• kwankew

Mulanje

We could go to Blantyre twice a month to get away from Nsanje. Blantyre is the commercial center of Malawi. It has been over a month for me before going back. I intended to go back last week but I was persuaded to go this weekend as almost all the expats would be going to Blantyre and one expat knew I love the mountains and was entertaining the idea of going to Mulanje, the highest mountain in central Africa.

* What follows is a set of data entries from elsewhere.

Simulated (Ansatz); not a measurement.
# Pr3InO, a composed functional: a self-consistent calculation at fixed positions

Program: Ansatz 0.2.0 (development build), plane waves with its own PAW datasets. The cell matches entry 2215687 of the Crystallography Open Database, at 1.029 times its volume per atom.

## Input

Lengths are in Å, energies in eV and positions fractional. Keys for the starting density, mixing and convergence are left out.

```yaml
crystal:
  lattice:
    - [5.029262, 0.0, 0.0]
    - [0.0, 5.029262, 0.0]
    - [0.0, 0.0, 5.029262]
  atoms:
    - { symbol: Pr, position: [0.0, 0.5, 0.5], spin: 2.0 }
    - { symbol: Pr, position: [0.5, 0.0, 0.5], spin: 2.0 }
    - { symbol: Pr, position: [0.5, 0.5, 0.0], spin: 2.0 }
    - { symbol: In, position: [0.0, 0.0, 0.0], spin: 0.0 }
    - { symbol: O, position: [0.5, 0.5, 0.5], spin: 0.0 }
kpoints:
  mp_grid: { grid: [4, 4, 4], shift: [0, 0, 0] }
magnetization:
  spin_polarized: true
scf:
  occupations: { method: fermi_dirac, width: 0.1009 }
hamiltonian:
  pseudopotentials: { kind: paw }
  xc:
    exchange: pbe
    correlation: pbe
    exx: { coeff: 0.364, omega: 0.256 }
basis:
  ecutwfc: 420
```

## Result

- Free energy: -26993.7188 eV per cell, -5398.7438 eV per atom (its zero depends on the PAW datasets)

I began to look into the website of the Mountain Club of Malawi and at the same time I wrote Doug P. who visits Malawi frequently, about visiting Mulanje. I met Doug a few years ago when I inquired about the best way to visit the different tribes in southern Ethiopia on the website of Lonely Planet Thorn Tree forum. He replied by asking if I would like to have a traveling companion as he would be in Addis Ababa and was also contemplating traveling to southern Ethiopia. He tried to reassure me that he was not stalking me and invited me to peruse his MSF blog. I hesitated and waited two days before looking at part of it and we did travel together for two weeks and have remained friends since.

Through him I was able to contact Gillian who is a member of the Mountain Club of Malawi and she happened to be going to Mulanje this weekend and so five of us: Gillian and Aiden from Ireland, Milan from Slovakia and Erin and I from the US started early on Saturday morning to Mulange. My fellow expat backed out the last moment preferring to stay in Blantyre.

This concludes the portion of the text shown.